Cancian, Francesca M. 1993. “Conflicts between Activist Research and Academic Success: Participatory Research and Alternative Strategies.” The American Sociologist 24 (1): 92–106. doi:10.1007/BF02691947.

Cox, Laurence. 2015. “Scholarship and Activism: A Social Movements Perspective.” Studies in Social Justice 9 (1): 34–53. doi:10.26522/ssj.v9i1.1153.

Drohan, Brian. 2017. Brutality in an Age of Human Rights: Activism and Counterinsurgency at the End of the British Empire. Cornell University Press. Brutality in an Age of Human Rights: Activism and Counterinsurgency at the End of the British Empire on JSTOR.

Flood, Michael, Brian Martin, and Tanja Dreher. 2013. “Combining Academia and Activism: Common Obstacles and Useful Tool.” Australian Universities’ Review 55 (1): 17–26. doi:10.3316/aeipt.196880.

Hales, Rob, Dianne Dredge, Freya Higgins-Desbiolles, and Tazim Jamal. 2018. “Academic Activism in Tourism Studies: Critical Narratives from Four Researchers.” Tourism Analysis 23 (2): 189–99. doi:10.3727/108354218X15210313504544.

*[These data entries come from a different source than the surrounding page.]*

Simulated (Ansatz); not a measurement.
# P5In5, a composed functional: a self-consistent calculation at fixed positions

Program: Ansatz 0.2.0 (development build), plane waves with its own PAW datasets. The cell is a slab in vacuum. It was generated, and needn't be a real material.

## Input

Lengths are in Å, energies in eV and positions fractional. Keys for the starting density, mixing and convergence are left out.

Hawthorne-Steele, Isobel, Rosemary Moreland, and Eilish Rooney. 2015. “Transforming Communities through Academic Activism: An Emancipatory, Praxis-Led Approach.” Studies in Social Justice 9 (2): 197–214. doi:10.26522/ssj.v9i2.1152.

Newman, Paul. 1998. “We Has Seen the Enemy and It Is Us: The Endangered Languages Issue as a Hopeless Cause.” Studies in the Linguistic Sciences 28 (2): 11–20. We has seen the enemy and it is us: The endangered languages issue as a hopeless cause | IDEALS.

———. 2003. “The Endangered Languages Issue as a Hopeless Cause.” In Language Death and Language Maintenance: Theoretical, Practical and Descriptive Approaches, edited by Mark Janse and Sijmen Tol, 1–13. Current Issues in Linguistic Theory 240. Amsterdam, Netherlands: John Benjamins. doi:10.1075/cilt.240.03new.

Piven, Frances Fox. 2010. “Reflections on Scholarship and Activism.” Antipode 42 (4): 806–10. doi:10.1111/j.1467-8330.2010.00776.x.

Smith, Andrea. 2007. “Social-Justice Activism in the Academic Industrial Complex.” Journal of Feminist Studies in Religion 23 (2). Indiana University Press: 140–45. Project MUSE - Social-Justice Activism in the Academic Industrial Complex.

1 Like

Hi again Hugh,

To be clear I find this topic a bit tiresome. SIL is funded by Wycliffe, Wycliffe is a missionary organization whose stated aims include goals that aren’t what an academic institution would try to do. You can try to argue that that isn’t the case but I mean, both orgs’ financial statements are readily available. SIL is funded by Wycliffe.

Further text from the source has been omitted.